Another day, another sign that Big Labor has nuked the fridge.
The SEIU is holding a webinar today, to assail for-profit learning institutions.
For-Profit Colleges Are Often a Bad Choice. Join Us Online and Learn Why.
And they’re often a good choice, a way to get into your career a couple of years ahead of your peers, and way to avoid blowing even more money on a state-run four-year institution that pays its associate deans and tenured professors of studies in the latest left-wing fad whopping salaries and employs the likes of Ward Churchill. The SEIU won’t be talking about any of that that.
College is usually a good thing. But when you attend a for-profit school—such as The Art Institutes, Argosy University, Brown Mackie College, South University, or others—it can do more harm than good. For-profit schools often mean higher tuition, more debt, and a lower chance of graduating than traditional schools.
For-profit schools are also largely held accountable by the forces of the market economy. If they can’t place graduates in jobs, people find out, and they have a harder time attracting students. The same cannot be said of state institutions, which are largely insulated from market dynamics that would force them to perform better.
That’s why we’re sponsoring a free public webinar on the dangers of for-profit colleges. Education experts, former for-profit recruiters, teachers and students will tell you everything you need to know to protect yourself—and your future.
Our panel includes:
- Kevin Kinser, Associate Professor in the Dept. of Educational Administration and Policy Studies, SUNY-Albany
- Barmak Nassirian, Associate Executive Director, American Association of Collegiate Registrars and Admissions Officers
- José Cruz, Vice President for Higher Education Policy and Practice, The Education Trust
- Osamudia R. James, Associate Professor of Law, University of Miami School of Law
- Kathleen Bittel, former EDMC recruiter and career services employee
- Jeremy Dehn, former EDMC instructor
- Suzanne Lawrence, former EDMC recruiter
- Mike DiGiacomo, former student at EDMC’s New England Institute of Art
And so forth. Can you say “Waste of time”?

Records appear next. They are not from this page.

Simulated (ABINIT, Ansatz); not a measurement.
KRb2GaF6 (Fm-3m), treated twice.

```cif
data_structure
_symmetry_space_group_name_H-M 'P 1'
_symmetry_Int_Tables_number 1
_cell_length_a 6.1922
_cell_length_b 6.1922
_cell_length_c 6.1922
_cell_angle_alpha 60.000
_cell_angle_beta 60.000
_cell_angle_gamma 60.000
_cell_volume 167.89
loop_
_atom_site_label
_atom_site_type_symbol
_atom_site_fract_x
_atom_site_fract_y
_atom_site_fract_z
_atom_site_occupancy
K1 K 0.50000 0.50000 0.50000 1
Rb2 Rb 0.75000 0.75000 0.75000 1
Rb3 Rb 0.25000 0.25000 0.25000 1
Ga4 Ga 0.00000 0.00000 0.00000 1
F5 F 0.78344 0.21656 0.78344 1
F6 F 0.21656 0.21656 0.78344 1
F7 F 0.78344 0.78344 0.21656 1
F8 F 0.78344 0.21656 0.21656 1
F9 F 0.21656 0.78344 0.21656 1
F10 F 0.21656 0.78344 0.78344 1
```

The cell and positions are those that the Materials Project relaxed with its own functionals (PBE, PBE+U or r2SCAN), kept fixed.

Actually it’s part of a concerted campaign against for-profit schools. Here’s what’s going on. The Obama administration has launched a war against privately owned, for-profit colleges, through the Gainful Employment rule. To what end, I’m not sure at this point. Even some liberal Democrats have questioned the administration’s attack on for–profit schools, and called for Obama’s Department of Education to be investigated for shady deals related to that rule. And now Big Labor is launching this flank attack on the for-profits.
Don’t ever forget that Barack Obama pledged to take the SEIU’s agenda with him into the White House. That’s one of the very few promises he has managed to keep.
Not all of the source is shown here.